Gran Electrica

5 Front Street, Brooklyn
(718) 852.2789

This Saturday I joined a couple of friends in Brooklyn for eating, drinking, and gallavanting. We met up in Dumbo and headed over to Gran Electrica for margaritas and tacos. The restaurant is spacious and consists of multiple rooms as well as a big backyard area with loads of tables, so we chose to sit outside to take advantage of the unusually Spring-like mid-July afternoon. We shared a crab tostada and an assortment of meat tacos (beef brisket, carnitas, and tongue). The food was prepared well and really flavorful, and the tamarind margarita that I drank was tart, sweet, and refreshing.

By early evening, we had ended up in another part of Brooklyn and finished our day off with some excellent handmade ice cream at Ample Hills Creamery (which I had first sampled at Choice Eats 2012). Their salted “crack” caramel flavor is crazy good.


Bill’s Bar & Burger

Rockefeller Center, NYC

A few months ago I ate at Bill’s Bar & Burger for the first time. Considering their name, I figured I had to try a cheeseburger. I also had sweet potato fries, and the chopped salad. The burger was nothing special, the fries were okay, and the salad was tasty, but none of it would draw me back again. However, during that meal, I kept noticing that people all around me were ordering a dish I had overlooked on the menu. I made a mental note to come back at least one more time and try the Blackened Mahi Tacos.

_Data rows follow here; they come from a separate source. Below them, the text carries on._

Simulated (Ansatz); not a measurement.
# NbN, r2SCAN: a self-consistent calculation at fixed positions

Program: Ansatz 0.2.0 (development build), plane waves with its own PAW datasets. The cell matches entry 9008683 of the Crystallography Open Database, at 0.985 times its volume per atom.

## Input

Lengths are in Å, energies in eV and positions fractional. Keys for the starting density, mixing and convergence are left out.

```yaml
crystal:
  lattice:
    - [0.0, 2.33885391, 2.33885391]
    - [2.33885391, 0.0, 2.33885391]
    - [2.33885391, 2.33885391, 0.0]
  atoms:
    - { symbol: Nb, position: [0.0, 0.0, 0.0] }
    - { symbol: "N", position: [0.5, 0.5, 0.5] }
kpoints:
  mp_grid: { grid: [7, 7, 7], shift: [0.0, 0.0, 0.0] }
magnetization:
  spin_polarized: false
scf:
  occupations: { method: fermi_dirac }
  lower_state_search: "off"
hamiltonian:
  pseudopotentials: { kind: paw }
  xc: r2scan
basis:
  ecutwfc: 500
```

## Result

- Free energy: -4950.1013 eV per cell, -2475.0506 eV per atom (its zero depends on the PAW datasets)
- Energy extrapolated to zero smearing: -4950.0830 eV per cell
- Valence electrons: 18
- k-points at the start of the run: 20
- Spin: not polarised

I finally went back and tried the tacos and they were really delicious. I understand why it appeared to be so popular during my first trip. The fish was cooked nicely and had a well-seasoned crust on most of the surface. Beneath the fish was shredded lettuce, a small dollop of basic guacamole, and some crunchy cole slaw, and on top, a generous drizzle of chipotle aioli and diced tomatoes and onions.

Yum. They might not be authentic Mexican tacos but the flavors and textures were great. I’ll gladly go back to Bill’s again to have these.


11 Doyers Street, NYC
(212) 227.3099

Tucked away on Chinatown’s Doyer Street, a tiny unassuming street that makes me feel like I’m not in New York, or even the U.S. for that matter, are next door neighbors #9 & #11. The two establishments at these addresses share the same owners and a no-sign-outside-try-and-find-us speakeasy attitude.

Mexican restaurant Pulqueria is accessed by somehow locating a staircase from the street that leads down to the floor below and then picking from three random doors in a tiny vestibule. I don’t know what’s behind two of the doors because fortunately my friend and I picked the winner on the first try. Through the door and the heavy curtain just past it, we found ourselves in a surprisingly spacious restaurant with a large tiki-inspired bar room on one side and a dining room on the other.

The Negroni Mexicano starts out with a small amount of mezcal in a cocktail glass which is set on fire before getting combined with aperol, vermouth, and bitters. It’s intensely smoky and paired well with the spicy flavors of the dishes I sampled. Their guacamole was decent enough, with the avocado not fully pureed and prepared with minimum fuss.

The friendly bartender talked us in to trying the taco verduras, filled with grilled cactus among other ingredients. The flavors and seasonings were great but I would have liked more cactus.  Definitely a good suggestion, though. The slow roasted pork in the cochinita pibil taco was juicy, and the addition of annato seed added a vibrant red color.

Next time I go I’ll make sure to try their pulque, a fermented agave beverage that is said to be created by lightning flashing in the fields.

Next week: cocktails at sister bar Apotheke


111 West 17th Street, NYC
(212) 691.4477

Queso Flameado

Cheese baked in a small cast iron skillet is available with a few different mix-in options. The one I tried was “Norteno” style, with ground up chorizo beneath the thick and gooey blanket of cheese. The tasty crust that formed on top from being under the broiler (or maybe by being sprinkled with tequila and set on fire?) was the best part.

Tacos de Carne Asada

Extremely pricey at $7 a taco, but the meat was flavorful and perfectly grilled.

Taquitos de Chilorio

Of the three dishes these small, crispy pork rolls had the least oomph, but the duo of dipping sauces was delicious.

The steak tacos are also available in an entree size, and the skillet of queso is accompanied with a cup of guacamole and flour tortillas. This amount of food was perfect for two people.

The Margarita Clasica (not pictured) that I ordered to wash all this down with was not good. The tartness was overpowering and the tequila seemed non-existant, so I was basically drinking a watered down, sour limeade. I have a hunch sitting at the bar during happy hour (when the margaritas are only $5) makes a difference with how the drinks turn out.